In the latest example of creative use of web design for satire, the Democratic National Convention has launched a website misleadingly labeled RomneyTaxPlan.com.
Just above a bright red button that reads "GET THE DETAILS," a message tells visitors that clicking the button will give them the background on the Republican presidential candidate's plan to accomplish the tax goals set out in his campaign.
The trick is that the button cannot be clicked. When a mouse cursor tries to scroll over the button, it jumps aside.
As a piece of satire, it's halfway decent. The joke is easy to get, and it's pretty creative. Even with the "Paid for by the Democratic National Committee" disclaimer discretely attached to the bottom, it could have deceived a casual reader long enough for them to think it was legitimate before they clicked.
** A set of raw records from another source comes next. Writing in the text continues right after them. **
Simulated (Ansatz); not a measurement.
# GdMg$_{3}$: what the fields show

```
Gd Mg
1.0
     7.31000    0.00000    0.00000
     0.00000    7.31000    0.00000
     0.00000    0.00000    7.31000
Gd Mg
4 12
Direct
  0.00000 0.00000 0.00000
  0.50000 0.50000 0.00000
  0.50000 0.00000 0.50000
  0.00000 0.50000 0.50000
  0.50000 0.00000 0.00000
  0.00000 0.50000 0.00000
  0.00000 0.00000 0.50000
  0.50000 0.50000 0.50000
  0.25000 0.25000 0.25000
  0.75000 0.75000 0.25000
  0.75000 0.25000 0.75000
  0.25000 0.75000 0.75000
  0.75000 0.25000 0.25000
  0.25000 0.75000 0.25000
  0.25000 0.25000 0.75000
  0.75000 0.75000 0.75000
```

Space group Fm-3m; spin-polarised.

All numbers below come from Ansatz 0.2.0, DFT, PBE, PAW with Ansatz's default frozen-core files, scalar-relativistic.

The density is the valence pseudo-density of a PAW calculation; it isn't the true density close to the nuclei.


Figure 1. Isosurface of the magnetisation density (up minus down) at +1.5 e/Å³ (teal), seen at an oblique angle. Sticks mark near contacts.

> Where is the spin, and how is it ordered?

But I can't get over the logo. The DNC just couldn't hold back from inserting that "half of" joke scribbled in between the "Romney: Believe in America" slogan. That's the first thing most people see when they get to the site, so going for another joke there just gives up the punchline immediately.
Maybe the DNC should have taken some notes from web designer Erik August Johnson, who earned 15 minutes of fame last month when he launched a dysfunctional "replacement" Google search engine that purported to be sponsored by the National Football League - a well-time jab on the NFL's since-resolved replacement referee fiasco.
Either way, if this is the way internet parody is heading, I'm OK with it.